Another device to carry....not. May be one of dumbest devices this decade given resources available on a smartphone.
True, Hurrican Maria reminded us about not to depend on commercial infrastructure. As for the pager, it is a cool option for emergency activations and where to tune. This saves precious HT battery life.
You couldn't depend on during any of the big storms. Katrina I had a phone but it was because Nextel came in a setup temporary cell sites and provided city employees with a phones. My personal phone didn't work for weeks.
Cool, I can send a message to my friend and tell him to get on the radio. Oh wait, I can already do that on my cell phone.
I would like to use pagers for calling out volunteers for Search and Rescue and ARES (who supports SAR here in eastern Oregon). I assume that the hotspot (I never used one) is very limited in range. We have lots of mountains but most of the volunteers are centralized and could be LOS through a repeater. Could something like what you described in the video be used for this? (I don't monitor this here so I'm hoping someone might include an @ ARRL email to me) thanks
Is there a way to link a paper into the APRS network, listening for messages addressed to for example K7AA-15?
I wonder how APRS fits in here. If I beacon my position, that seems to be one way, I guess it falls under "telemetry"? BTW, I still carry a pager to this day for our regions Fire paging.

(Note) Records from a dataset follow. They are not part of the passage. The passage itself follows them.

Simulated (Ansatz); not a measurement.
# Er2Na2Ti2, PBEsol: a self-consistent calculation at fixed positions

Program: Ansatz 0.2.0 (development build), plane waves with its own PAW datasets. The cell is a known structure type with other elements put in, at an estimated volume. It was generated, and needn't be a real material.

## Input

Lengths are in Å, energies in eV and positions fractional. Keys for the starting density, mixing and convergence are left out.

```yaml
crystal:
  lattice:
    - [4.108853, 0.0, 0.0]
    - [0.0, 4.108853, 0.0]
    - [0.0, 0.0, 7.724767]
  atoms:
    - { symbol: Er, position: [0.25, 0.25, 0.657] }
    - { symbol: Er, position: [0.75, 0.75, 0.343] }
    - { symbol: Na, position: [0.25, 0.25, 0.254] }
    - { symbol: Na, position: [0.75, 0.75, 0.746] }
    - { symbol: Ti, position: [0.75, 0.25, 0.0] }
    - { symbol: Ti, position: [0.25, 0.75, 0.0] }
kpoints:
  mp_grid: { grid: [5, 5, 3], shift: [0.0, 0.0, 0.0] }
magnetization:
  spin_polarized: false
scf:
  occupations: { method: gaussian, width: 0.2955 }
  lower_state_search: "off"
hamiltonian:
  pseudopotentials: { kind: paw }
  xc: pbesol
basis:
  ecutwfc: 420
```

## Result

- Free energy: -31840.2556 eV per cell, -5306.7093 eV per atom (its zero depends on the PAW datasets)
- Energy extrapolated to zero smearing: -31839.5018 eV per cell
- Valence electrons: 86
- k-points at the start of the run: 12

That's a great question. Have not studied it enough to reach a conclusion. I copy ARPS on a couple of different rigs and many times see a designator other than a call sign where the call sign would normally appear. I can't find a call sign anywhere on the screen. I don't know if it's because my screen does not include complete information being transmitted or if there is simply no call sign being transmitted. From time to time will see an aircraft ID but the call sign will appear on another line. There are some weather stations that broadcast from local airports on 144.390 with something like MEDAPHL (exact lettering may be off) but no call sign. I have no idea how this is a legal transmission unless, as stated, my screen is not displaying all the transmitted information.
If the data is entered onto the APRS network via TCP/IP with no RF involved, it's totally legit. That's what most WX stations do along with others that send telemetry. They don't use RF. When you RX these beacons via RF on APRS, you will also RX the call of the station that is sending the information.
That's my point. I am receiving the information via RF but can't locate the call of the transmitting station. It's either because the device I am using is not capturing all of the information or no callsign is being transmitted if there is one.
Gotcha... now I know what you were saying There will be a call sign if the data is sent with RF but, like you said, depending on what you're using you're probably just not seeing it.